When you are asked to imagine Native American art, chances are you might be less familiar with its artists. 

However, in its final few days, the exhibit “Art for a New Understanding: Native Voices, 1950s to Now” at Duke University’s Nasher Museum of Art is hoping to challenge any preconceived notions. The exhibit is doing so alongside Choctaw singer/songwriter Samantha Crain, who will visit the museum on Jan. 9 at 5:30 p.m. to perform some of her award-winning music.

“I love visual art, and I really like any sort of experience or performance that takes me out of sort of the normal playing in clubs or theater sort of gig,” Crain said. “I'm in this to make connections with people on a really unique level, where it doesn't just get sort of repetitive.”

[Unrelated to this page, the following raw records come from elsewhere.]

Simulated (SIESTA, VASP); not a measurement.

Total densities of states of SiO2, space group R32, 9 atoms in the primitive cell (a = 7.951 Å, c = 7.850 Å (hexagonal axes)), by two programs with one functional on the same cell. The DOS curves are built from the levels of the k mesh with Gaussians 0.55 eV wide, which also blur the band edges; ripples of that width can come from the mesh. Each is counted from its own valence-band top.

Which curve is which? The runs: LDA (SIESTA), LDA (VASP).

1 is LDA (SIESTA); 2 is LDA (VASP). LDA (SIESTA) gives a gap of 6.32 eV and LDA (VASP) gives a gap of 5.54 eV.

This is not the first time that Crain has lent her talents to a museum exhibit. Crain previously wrote and sang two songs for “T.C. Cannon: At the Edge of America,” an exhibit at the Peabody Essex Museum back in 2018. It was this exhibit, then open at the National Museum of the American Indian, that introduced Lou Brown, the director of programs at Duke’s Forum for Scholars and Publics, to Crain’s music. 

Crain's music added depth to T.C. Cannon's work, making this exhibit memorable and special — qualities that the Nasher exhibit could benefit from, Brown said. 

Brown said this exhibit is an opportunity to recognize all the ways that Native Americans are part of the modern world, something that she said sometimes gets forgotten. 

For Marshall Price, curator of modern and contemporary art at the Nasher, the goal of the exhibit is to bring visibility to Native American art. 

“It may be an unexpected exhibition for some who have a perception that Native American art is, let's say, more traditional or historic in nature,” Price said. “So, because of that we felt like it was really important to have contemporary Native voices presented in this way.”

Crain shared similar thoughts about the perception of Native American art today. 

“I think most people hear the words 'Native American art' and the only thing they really know of are through the lenses of the colonial eyes or some sort of romanticized view of an indigenous American,” Crain said. “So, I think any sort of exhibit that really digs into Native American art and from a multitude of different experiences is really important, just for the visibility of it.” 

Price said this exhibit is a lesson that will hopefully provide visitors with a greater understanding of indigenous culture, art culture and even some of the issues facing Native American communities in the country today. The museum is also learning from its own desire for visibility and has started to add works by Native artists to the collection. 

“We don't have anything in the books of this scale at the moment, but we definitely are looking to include Native American artists in the mix moving forward, much, much more so than we have," Price said.